The Archbishop awards the Rt Revd Dr Wolfgang Huber the Nikaean Cross

Thursday 10th September 2009

The Nikæan Club's Annual Dinner welcomed 126 members and guests in The Great Hall at Lambeth Palace. The Archbishop of Canterbury welcomed Bishop Wolfgang Huber as Guest of Honour. Following the speeches, (available below), the Archbishop presented Bishop Huber, Chairman of the Council of the Evangelical Church in Germany, with The Nikæan Cross for services to ecumenism.

Transcript of the Archbishop's Speech:

Reverend Fathers, Brothers, Sisters, Ladies and Gentlemen. It's a great pleasure to welcome you here this evening for another very joyful and very special occasion for the Nikæan Club. I'm sure that you would like me to thank on your behalf all those who have prepared and served our meal this evening. I think we've been very well looked after.

I feel that I should also thank the librarian and the staff of the Lambeth Palace Library for allowing us into this 'sacred' library space this evening. I know that they're always a little bit apprehensive that we're going to throw food at the books, but I can always assure them that the Nikæan Club is generally fairly well behaved at least, until this stage in the evening.

It's a particular pleasure to welcome Bishop Huber and Frau Huber as our guests tonight. Bishop Huber has had a very, very distinguished career indeed in the Evangelical Church in Germany, both as a scholar and researcher, and as a bishop and a church leader, and now holding the senior episcopal position in the Evangelical Church in Germany (EKD).

Bishop Huber has contributed memorably and effectively to theological debate in general: to debate on public and ethical questions in particular, not only in Germany but in the whole European context. And (as I can testify with great warmth of feeling) he has been a faithful friend to the Church of England and has furthered the relationship created through the Meissen Agreement with great enthusiasm and great commitment.

I have the happiest of memories of the time when we jointly chaired the meeting of the theological section of the Meissen commission in Berlin some years ago as part of the commemoration of the centenary of Dietrich Bonhoeffer. Bonhoeffer's work has been a focus for Bishop Huber's enthusiasm and research for many years and it's been one of those areas where we've found a great deal of common ground and common appreciation.

It's sometimes said with, sadly, a degree of truth that certainly in the last couple of hundred years the Church of England has not taken its Reformed partners on the Continent of Europe with the seriousness they deserve. It has developed its own varieties of Reformed Protestantism and has sometimes found that its most natural partner in dialogue is the Roman Catholic Church.

And yet, if we look back to our independent Anglican origins the sense of belonging to a conversation among what was sometimes wonderfully called 'the best reformed churches' was very much part of the Anglican identity in the early decades after the Reformation. Facing as we do, highly complex and rapidly changing societies, and facing them as Churches deeply rooted in and involved in the political lives of our nations. It's more than ever important that the German Church and the Church of England develop not only a sympathetic and intelligent mutual understanding, but a capacity to speak together in the European context on many of the issues of the age. We've been speaking over dinner about some of those issues: about the issues of bio-ethics, about issues of economic ethics. All those issues that press so hard upon all of us. And I know that we share a concern that the churches in Europe; Catholic and Reformed, should together help Europe itself to form a sense of its moral identity and it's moral vocation so that the European Union becomes something just a little bit more than a financial convenience.

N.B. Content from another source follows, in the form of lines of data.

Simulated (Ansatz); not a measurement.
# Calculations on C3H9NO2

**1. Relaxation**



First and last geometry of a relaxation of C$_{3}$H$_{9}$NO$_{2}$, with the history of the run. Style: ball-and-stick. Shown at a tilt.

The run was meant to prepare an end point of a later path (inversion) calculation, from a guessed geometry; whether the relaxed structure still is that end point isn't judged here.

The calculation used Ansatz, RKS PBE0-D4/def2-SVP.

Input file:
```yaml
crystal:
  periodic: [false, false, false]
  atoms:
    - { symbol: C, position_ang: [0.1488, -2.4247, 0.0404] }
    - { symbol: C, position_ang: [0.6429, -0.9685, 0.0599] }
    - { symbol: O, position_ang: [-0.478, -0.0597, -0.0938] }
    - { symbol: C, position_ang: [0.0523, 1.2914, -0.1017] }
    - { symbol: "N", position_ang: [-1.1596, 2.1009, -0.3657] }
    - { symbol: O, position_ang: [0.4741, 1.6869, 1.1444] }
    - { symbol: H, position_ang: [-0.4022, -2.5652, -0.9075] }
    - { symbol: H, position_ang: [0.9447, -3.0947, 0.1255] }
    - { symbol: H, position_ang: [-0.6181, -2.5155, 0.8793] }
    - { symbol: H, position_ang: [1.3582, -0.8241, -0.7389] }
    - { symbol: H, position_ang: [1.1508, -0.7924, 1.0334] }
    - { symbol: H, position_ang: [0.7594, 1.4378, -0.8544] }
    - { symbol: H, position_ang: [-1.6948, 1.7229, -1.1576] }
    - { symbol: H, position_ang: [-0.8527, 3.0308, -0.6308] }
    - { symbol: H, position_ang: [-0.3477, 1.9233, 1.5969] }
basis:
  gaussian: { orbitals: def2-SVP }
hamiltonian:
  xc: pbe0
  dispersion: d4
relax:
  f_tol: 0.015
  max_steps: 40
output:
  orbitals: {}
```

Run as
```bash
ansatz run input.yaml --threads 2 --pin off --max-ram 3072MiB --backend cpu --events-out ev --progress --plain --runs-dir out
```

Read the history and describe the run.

The Euro is no doubt a very important institution but in and of itself it doesn't create that shared moral vision. So the Meissen Agreement has in the years past, been an opportunity to share experience between the English and the German churches, to share our perspectives and our vision, and to share something of what we believe we have to contribute to the on-going conversation about the identity and the future of Europe itself, in a world of instability and violence and injustice.

In the post-war period our nations have grown together in any number of ways. We have, by the grace of God, been enabled in Europe to think about what reconciliation might concretely mean. We have something to share with the wider world, and that is why it is important that this particular conversation with our German brothers and sisters should continue, and be the focus of our energy and our commitment.  It's why I'm truly delighted to welcome you tonight, Wolfgang, in our midst as a valued friend and colleague, and to invite you to address us.